Prototyping My Bloody Oar
Velum
Walnut and Silver
Porcelain
Lead
My Bloody Oar is a new legal instrument made by the artist, it is an agent to show how some existing historic objects can be integrated into society’s current rituals, with sometimes little known, or questioned, about their histories. It is the size of the average human body, a character, and a response to the Admiralty Silver Oar (copy, right), which is 2 feet in length and thought to date from the 1360s, a well-understood symbol of British naval power, punishment and death throughout the British Empire, copies of which are still processed into courtrooms today. The silver oar was processed publicly at executions of convicted pirates before their hanging. My Bloody Oar was processed on the shoulders of the Merchant Navy in a street performance piece following the historic procession route of its admiralty oar predecessor, it became a character to carry revised messages to the public (Carry the Woman You Forgot, 2018). It displays a poem engraved in silver written by the artist based on love letters found in Trinity House archive and from the perspective of the forgotten women victims of naval impressment and the silver oar.

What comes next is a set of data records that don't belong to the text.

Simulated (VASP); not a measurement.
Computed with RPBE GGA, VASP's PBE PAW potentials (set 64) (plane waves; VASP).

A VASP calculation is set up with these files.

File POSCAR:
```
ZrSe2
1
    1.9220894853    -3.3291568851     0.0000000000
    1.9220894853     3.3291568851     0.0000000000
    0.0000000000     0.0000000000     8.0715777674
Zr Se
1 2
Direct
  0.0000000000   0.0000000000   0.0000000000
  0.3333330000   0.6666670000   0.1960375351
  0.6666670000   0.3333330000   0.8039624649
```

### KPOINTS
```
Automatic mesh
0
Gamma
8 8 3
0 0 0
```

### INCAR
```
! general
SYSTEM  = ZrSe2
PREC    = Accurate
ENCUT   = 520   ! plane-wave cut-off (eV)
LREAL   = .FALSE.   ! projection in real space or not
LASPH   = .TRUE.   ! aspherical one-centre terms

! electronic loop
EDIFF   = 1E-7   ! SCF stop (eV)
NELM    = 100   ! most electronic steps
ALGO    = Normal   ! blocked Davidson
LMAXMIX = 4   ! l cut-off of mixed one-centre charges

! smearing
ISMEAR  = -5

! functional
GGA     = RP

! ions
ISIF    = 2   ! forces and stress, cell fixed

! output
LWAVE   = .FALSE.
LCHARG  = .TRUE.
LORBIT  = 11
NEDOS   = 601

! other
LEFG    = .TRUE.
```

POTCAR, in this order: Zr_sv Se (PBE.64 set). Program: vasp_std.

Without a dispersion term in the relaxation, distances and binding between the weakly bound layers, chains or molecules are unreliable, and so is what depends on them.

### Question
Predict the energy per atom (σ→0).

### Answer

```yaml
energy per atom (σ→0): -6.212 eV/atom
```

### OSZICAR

Nearly a year in the making, the title also refers to a mishap whilst sculpting the oar involving a lot of my blood - it’s still in there... it is also a reference to the last line of a piracy play from 1639 in which the silver oar was described on stage as being made to blush with blood. I learned my skills from the former Tyneside ship builders, the best and most talented men who had turned their hand to wood turning under the guise of the Northumbria Wood Turners. A fitting way to learn a skill that links to those communities today. Attended by 500, the procession in 2018 of My Bloody Oar wound its way from the Guildhall Courtroom to Trinity House, Newcastle in 2018, now on permanent display at Trinity House Museum, Newcastle.